Monday, October 18, 2010

giving God my all...

you know... I give God my mind and my heart and my body... to do whatever He wants to do in my life... but a few days ago... He asks me for my stomach... now that seemed really strange to me...

the background to this is... God wants me to give up sugar and white flour... I have a long standing love affair with biscuits and cookies... so I have not been able to give God what He wants... and He reveals to me that I am trying to do this in my own power... and I think... well of course I am.. this is not something spiritual... this is just what I'm eating...

well amazingly to me... God seems to think that even what I eat is His... if we go deeper into it... I guess this is one more thing that we try to keep control of... trying to hold on to some semblance of power... I don't think it is so much about what I am eating... as it is about giving it to God...
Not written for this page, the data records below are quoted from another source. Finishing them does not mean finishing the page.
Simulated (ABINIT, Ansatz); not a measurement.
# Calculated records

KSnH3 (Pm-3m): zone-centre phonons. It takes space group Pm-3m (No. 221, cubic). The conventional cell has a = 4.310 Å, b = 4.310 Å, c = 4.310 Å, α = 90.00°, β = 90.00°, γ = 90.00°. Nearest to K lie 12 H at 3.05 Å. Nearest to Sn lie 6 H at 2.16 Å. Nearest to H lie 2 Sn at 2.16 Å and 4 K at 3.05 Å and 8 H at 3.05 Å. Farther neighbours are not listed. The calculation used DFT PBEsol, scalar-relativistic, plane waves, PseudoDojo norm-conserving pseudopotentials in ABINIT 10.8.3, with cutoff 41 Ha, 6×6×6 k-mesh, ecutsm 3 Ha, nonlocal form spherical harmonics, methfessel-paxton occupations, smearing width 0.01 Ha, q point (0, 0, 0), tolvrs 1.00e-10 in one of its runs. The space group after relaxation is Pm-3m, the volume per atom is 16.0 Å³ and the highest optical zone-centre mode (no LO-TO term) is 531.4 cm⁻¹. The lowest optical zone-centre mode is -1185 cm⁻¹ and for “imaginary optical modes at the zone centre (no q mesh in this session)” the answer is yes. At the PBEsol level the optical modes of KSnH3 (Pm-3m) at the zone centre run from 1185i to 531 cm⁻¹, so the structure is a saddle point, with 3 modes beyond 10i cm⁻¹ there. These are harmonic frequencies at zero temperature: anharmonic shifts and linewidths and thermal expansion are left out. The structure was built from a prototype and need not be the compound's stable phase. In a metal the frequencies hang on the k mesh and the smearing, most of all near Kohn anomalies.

it is hard to recognize that every part of us... every little thing is God's.. not our own... and it is to Him to have control of it... and we don't like to give Him control of anything much less of everything... so this morning... as I wake.. and I am praying.. and giving God my life.. my mind.. my heart.. my body.. I also give Him my stomach... and even though I really don't understand it... it is about surrender..

so Lord continue to lead me... teach me to give You every part of me that I knowingly and unknowingly withhold... I ask you to control my entire life... I submit completely to You.. in Jesus name.. amen.amen.amen.